Jackal is a Bastard, and proud of it.
One of several groups sworn to protect the hostile Lot Lands, these half-orcs patrol the area on their giant war hogs; fighting, carousing and generally behaving more like a gang than knights.
For my regular readers, you already know that The Grey Bastards was one of my top reads of 2018. The fact that I’m only just now writing my review of it should count against me, not the book which is fantastic.
Orcs are often given short shrift in fantasy, portrayed as blood-thirsty savage creatures. Jackal and his cohorts, especially his two closest friends, while certainly capable of extreme violence are warm, mostly likable frequently funny. The bantering conversations between the three of them is a high-light.
Jackel, for all his qualities; strong, protective, loyal to his friends, is definitely flawed. Less an unreliable narrator and more of an unsophisticated one; he has a tendency to take everyone he meets on his pre-conceived notions and is frequently unwilling to listen to any opinion that contrasts with his own. Only when he is forced to by the actions (and the history) of others, does he reassess his thoughts.

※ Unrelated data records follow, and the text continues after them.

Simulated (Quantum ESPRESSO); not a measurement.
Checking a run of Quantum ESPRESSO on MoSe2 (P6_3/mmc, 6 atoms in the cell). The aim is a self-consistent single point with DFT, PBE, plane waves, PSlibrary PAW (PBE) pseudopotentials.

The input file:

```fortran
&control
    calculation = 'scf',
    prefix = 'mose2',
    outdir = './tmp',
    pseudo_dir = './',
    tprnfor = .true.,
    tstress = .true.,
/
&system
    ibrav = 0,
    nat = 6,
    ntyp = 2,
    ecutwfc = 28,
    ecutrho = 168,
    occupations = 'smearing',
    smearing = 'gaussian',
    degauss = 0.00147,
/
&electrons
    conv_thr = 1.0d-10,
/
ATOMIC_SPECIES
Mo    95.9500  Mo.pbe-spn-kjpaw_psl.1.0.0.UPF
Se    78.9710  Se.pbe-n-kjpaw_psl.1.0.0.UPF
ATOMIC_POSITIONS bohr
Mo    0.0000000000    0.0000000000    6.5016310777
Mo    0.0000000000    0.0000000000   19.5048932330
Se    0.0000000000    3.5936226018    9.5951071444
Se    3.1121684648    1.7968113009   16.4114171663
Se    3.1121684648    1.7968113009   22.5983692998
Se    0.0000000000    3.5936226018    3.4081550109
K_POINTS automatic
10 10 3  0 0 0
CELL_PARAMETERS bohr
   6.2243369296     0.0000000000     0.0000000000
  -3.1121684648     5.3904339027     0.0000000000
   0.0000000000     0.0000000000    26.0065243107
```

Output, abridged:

The world building involved in this book is both fascinating and unexpected. The Bastards, and other groups of half-orcs, call themselves hoofs, and live by the creed of “Live in the saddle, die on the hog’; both by virtue of their war-hogs. These hogs are treated less like disposable mounts (a la many other fantasy novels involving horses) and more like beloved pets. The patterning of them after biker gangs seems almost inevitable.
Given the violence and language involved with this story, it’s not necessarily going to be for everyone. But if that won’t trouble you, I wholeheartedly recommend this book.